Now that the last of our mid-century acting knights has gone, it's tempting to picture all five of them in some royal colloquy. Olivier would surely hold the central, kingly ground. Ralph Richardson would take up the role of jester or deaf sommelier, just as John Gielgud would be floating master of ceremonies. Michael Redgrave might sit still, hunched and stunned, and Alec Guinness would be their fond audience, clapping lightly at their jokes sighing with a rapture for their stories.

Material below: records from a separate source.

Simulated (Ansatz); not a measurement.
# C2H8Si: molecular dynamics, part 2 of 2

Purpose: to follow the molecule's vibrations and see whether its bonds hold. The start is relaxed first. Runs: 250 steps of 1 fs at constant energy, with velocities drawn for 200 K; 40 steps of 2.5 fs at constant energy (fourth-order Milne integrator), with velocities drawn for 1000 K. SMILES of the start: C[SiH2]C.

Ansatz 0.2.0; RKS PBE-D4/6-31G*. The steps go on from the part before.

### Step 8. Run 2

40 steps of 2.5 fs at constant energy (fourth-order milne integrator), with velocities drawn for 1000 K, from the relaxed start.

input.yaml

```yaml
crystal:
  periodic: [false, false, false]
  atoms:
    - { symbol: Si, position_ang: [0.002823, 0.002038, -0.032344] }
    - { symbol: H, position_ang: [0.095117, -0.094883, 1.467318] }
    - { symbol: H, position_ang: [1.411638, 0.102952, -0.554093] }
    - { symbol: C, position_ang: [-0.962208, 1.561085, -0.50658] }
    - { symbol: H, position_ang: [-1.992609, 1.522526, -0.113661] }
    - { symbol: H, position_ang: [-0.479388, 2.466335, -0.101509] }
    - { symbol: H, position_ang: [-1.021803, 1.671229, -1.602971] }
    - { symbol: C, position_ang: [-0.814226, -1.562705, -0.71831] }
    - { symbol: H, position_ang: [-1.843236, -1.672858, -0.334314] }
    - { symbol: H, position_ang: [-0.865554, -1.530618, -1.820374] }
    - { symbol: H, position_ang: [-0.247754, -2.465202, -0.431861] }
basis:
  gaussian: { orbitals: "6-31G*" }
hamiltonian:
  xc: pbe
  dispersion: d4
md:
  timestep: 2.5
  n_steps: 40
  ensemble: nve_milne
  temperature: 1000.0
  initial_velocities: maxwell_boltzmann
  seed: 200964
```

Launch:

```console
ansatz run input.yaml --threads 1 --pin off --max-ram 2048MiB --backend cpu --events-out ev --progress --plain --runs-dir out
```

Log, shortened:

If approached directly, Guinness would say well, of course, he was their first disciple, a man so much in their debt. He had been younger, he would admit, and he would leave it to us to gather that he was more naturally shy, deferential, modest, inward than the others. And amused. Then Olivier, his instincts alert to competition, would jump out of his sleepy self with "Watch out for Alec! Altogether too reticent to be trusted." And Guinness then would chuckle, that pale, clear voice fruity with distinction. "You're too kind," he'd say. And somehow his bare eloquence lets you see how little kindness has to do with it.

He was the best read of actors and the most spiritually devout. Yet his bearing was simple, gentle and serene. If you ever doubt that, take another look at Oliver Twist (1948) and recollect that Guinness was only 34 at the time. The performance was a masterpiece of make-up as well as an inadvertent revelation of attitudes to Jewishness three years after the War.

Decades later, the performance seems surely (if innocently) anti-semitic. But there was something else: Fagin was ancient, but still as playful as his boys needed him to be. Guinness had read Dickens and seen how Fagin was a grotesque grown-up in the eyes of wretched youth. He was a monster but an abstract figure. With any more human immediacy, the pederastic signals would have been claustrophobic. Guinness's daring helped David Lean and other actors find the scale of Dickens.

So, early on, it seemed that Guinness on screen was a natural character actor, a master of voices (from pompous-lugubrious to bloodless aristocratic - Peter Sellers was one of his unofficial students). You could find that actor playing six d'Ascoynes in Kind Hearts and Coronets (1949), six stupid skittles for the droll Denis Price to dispatch. He put on a very clever nose to be Disraeli opposite Irene Dunne's Queen Victoria in The Mudlark (1950). He was gaunt but disturbing as one of The Ladykillers. And then, in 1959, with John Bratby's actual art, he was Gully Jimson, the mad muralist, in the film of Joyce Cary's The Horse's Mouth, directed by Ronald Neame.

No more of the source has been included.